Scottish independence: SNP confident in Aberdeenshire
Counting is well under way in First Minister Alex Salmond's constituency of Aberdeenshire, with SNP politicians optimistic about the outcome.
Postal ballots are being tallied up at the Aberdeen Exhibition and Conference Centre in Aberdeen, with the main ballot boxes expected to arrive soon.
Earlier, counting officer Colin Mackenzie told staff at the centre that there may be some delays in the process given the foggy weather.
Local SNP politicians have been gathering at the count to await the result.
Stewart Stevenson, SNP MSP for Banff and Buchan, declined to make a prediction on the outcome but said: "The answer is out there in the boxes, and we'll know in a few hours.
"I'm confident we're going to do very well, but you know we have to look at the polls which have us sitting within the margin of error. It can be either way."
Reflecting on the campaign, he said: "It's been a very exciting day, just as it's been a very exciting campaign.
"We've seen a mammoth re-engagement with voting, with the democratic process. So whatever the outcome, it's very important that these people are encouraged to remain engaged.
"I think as politicians we've got to be much more prepared to go out and listen to people. It's the politicians more than anyone else. I don't think we should lay this at the door of joe public at all, far from it. Politicians have to learn new ways of engaging with folk.
"The key thing is that it seems that people have decided this is different because they can change the system, not just the faces. I think that's why people have got re-engaged. Given that that's why they're getting re-engaged, I think most of the people who are coming out to vote who don't normally vote are likely to be Yes voters."
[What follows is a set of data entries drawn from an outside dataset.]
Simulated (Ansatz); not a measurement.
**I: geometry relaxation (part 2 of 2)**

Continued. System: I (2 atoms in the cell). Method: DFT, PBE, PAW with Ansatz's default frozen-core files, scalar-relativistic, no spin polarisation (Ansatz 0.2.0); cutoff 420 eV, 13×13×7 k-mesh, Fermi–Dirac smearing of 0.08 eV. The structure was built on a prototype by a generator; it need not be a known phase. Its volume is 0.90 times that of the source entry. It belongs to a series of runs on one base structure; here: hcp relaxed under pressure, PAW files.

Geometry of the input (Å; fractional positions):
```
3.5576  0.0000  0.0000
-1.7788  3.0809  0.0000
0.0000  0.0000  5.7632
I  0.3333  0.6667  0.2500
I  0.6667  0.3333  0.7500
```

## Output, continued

Dr Eilidh Whiteford, SNP MP for Banff and Buchan, said: "I'm reasonably confident over Scotland. But I just don't know."
She added: "The atmosphere today was really quite electric. The great thing about today has been just the turnout is phenomenal. It shows that people on both sides really care about Scotland and want a better future for Scotland.
"The fact that so many people have turned out has set Scottish politics alight and raises the bar for all politicians to deliver on the expectations of people.
"I think whatever the result it's been a tremendously positive thing for Scotland, to have this debate and I think from tomorrow we all work together to make Scotland a better place to live and work.
Christian Allard, SNP MSP for North East Scotland, said: "You are always confident but it's impossible to know. There are so many people who are voting for the first time, so many people that the polls don't usually take account of. Anything can happen, and will.
"The job is done, the people have voted, the campaigns have been run. The democratic process has been fantastic.
"You can't expect more when people tell you they are more than 60-years-old and they voted for the first time and they are delighted to have voted.
"I've been meeting so many people, so many people who have voted for the first time. People queuing, people happy, families, young people of 16 and 17 who have been able to vote for the first time. It was close to a party atmosphere. It was a good family event and so it should be, it's about democracy."
Earlier, Mr Salmond cast his referendum ballot alongside first-time voters 18-year-old Natasha McDonald and Lea Pirie, 28, at Ritchie Hall, Strichen.